New Jersey Supreme Court

Decided: April 28, 1933.


On appeal from the Supreme Court.

For the appellants, Kellogg & Chance.

For the respondent, Aaron L. Simon.

[110 NJL Page 524]


This is an appeal by the defendant below from a judgment recovered by the plaintiff in the New Jersey Supreme Court, Passaic County Circuit, on the following facts:

On September 4th, 1930, at noon, the automobile of the defendant Henry L. Smith, then under the control and management of his chauffeur, Hornstra, was traveling along Gregory avenue, in the city of Passaic, in a westerly direction. The plaintiff's decedent, a messenger boy aged sixteen, was riding his bicycle on the same street in an easterly direction. A collision took place, resulting in such serious injuries to the plaintiff's intestate that he died the same day. The trial court denied defendants' motion for a nonsuit and for a directed verdict.

The refusal of the court to nonsuit the plaintiff or direct a verdict in favor of the defendants is presented as error and argued upon the ground that there was no negligence on the part of the defendants that was the proximate cause of the happening and that the plaintiff's intestate was guilty of contributory negligence which was the proximate cause of the injuries and death. Now, if there was any negligence proven on the part of the defendants, or if there were any facts in the case from which such negligence could legitimately be inferred, or if the proofs on the question of contributory negligence were doubtful, the motions for nonsuit and direction of verdict were properly denied.

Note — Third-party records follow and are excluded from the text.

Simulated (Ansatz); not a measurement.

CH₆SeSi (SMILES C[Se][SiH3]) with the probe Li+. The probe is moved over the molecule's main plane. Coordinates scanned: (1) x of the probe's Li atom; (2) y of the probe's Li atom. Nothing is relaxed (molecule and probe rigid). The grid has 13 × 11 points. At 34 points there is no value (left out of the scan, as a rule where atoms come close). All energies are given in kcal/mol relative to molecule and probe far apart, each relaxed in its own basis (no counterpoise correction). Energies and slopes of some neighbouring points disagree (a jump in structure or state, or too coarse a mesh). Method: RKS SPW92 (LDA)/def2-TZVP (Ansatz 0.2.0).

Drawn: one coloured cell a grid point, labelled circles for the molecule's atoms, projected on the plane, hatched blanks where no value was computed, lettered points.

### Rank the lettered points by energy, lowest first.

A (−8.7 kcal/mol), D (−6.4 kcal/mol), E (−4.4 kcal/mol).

From the proofs submitted, the jury might have found, and doubtless did find, facts supporting the complaint in this case as evidenced by the following testimony:

One witness for the plaintiff, Joseph Berger, apparently disinterested, was near the scene of the accident at the time it happened. He had just gotten into his car, which was

[110 NJL Page 525]

parked at the curb on the right, and heard a crash. Looking up, he saw the plaintiff's intestate lying on the roadway, in a place to the right side of the center line of the road, defendant's car traveling thirty or forty feet after the collision took place. The boy's bicycle, too, was on the right of the center of the road. He further said that he heard no horn sounded as a warning, which fact defendant later admitted.

This accident happened almost in front of where the witness's car was stationed, a distance of about twenty feet away; he further says there was in fact no truck in front of the boy at the time and from behind which he came, as the defendant contends; that the boy was on the right-hand side of the roadway.

This testimony as to the position of the body of the plaintiff's intestate in the roadway, and that he lay well on the right-hand side of the center line of the road after the happening, was corroborated by two other apparently disinterested witnesses.

Now, on the motion for nonsuit, these proofs must be considered in the light most favorable to the plaintiff with all legitimate inferences that may be drawn therefrom and measuring the plaintiff's case by this rule it is plain that the court properly denied a motion for nonsuit.

On the defendants' case, plaintiff's testimony was in great part denied, the chauffeur testifying that the plaintiff's decedent "shot out from behind a truck" and into the left forward part of his automobile. It also indisputably appeared that the defendant's automobile emerged from this happening with a blown out left front tire and with the left door handle sheared off as well as damage to the left-hand tire well on front mudguard used to hold an extra tire. These, too, were significant facts for the jury's consideration, and that proof was likewise corroborated.

Now, as to motion for a direction of verdict, where, from the proofs, diametrically opposite conclusions may be reached, from the facts submitted by both sides, one favorable and the other unfavorable to the plaintiff, and these conclusions relate

[110 NJL Page 526]

both to the question of the defendants' negligence and to the question of contributory negligence of the plaintiff's intestate, the case should go to the jury. Consolidated Traction Co. v. Chenowith, 61 N.J.L. 554, citing Bahr v. Lombard, Ayres & Co., 53 Id. 233.

No presumption of negligence on the part of the decedent arises from a mere occurrence of the accident and the presentation by the parties of these discrepant proofs presents a jury question. Danskin v. Pennsylvania Railroad, 79 N.J.L. 526.

The facts in this case must be as measured by the rule laid down in this court that in order to justify a nonsuit or a direction of verdict, where contributory negligence is urged as the ground, such negligence on the part of the decedent must clearly appear conclusively as a fact or by necessary exclusive inference from the proofs. Pennsylvania Railroad v. Middleton, 57 N.J.L. 154; Danskin v. Pennsylvania Railroad Co., supra. These principles applied to the present case lead to the conclusion that the questions here involved were properly left to the jury.

The judgment will be affirmed, with costs.


For reversal -- None.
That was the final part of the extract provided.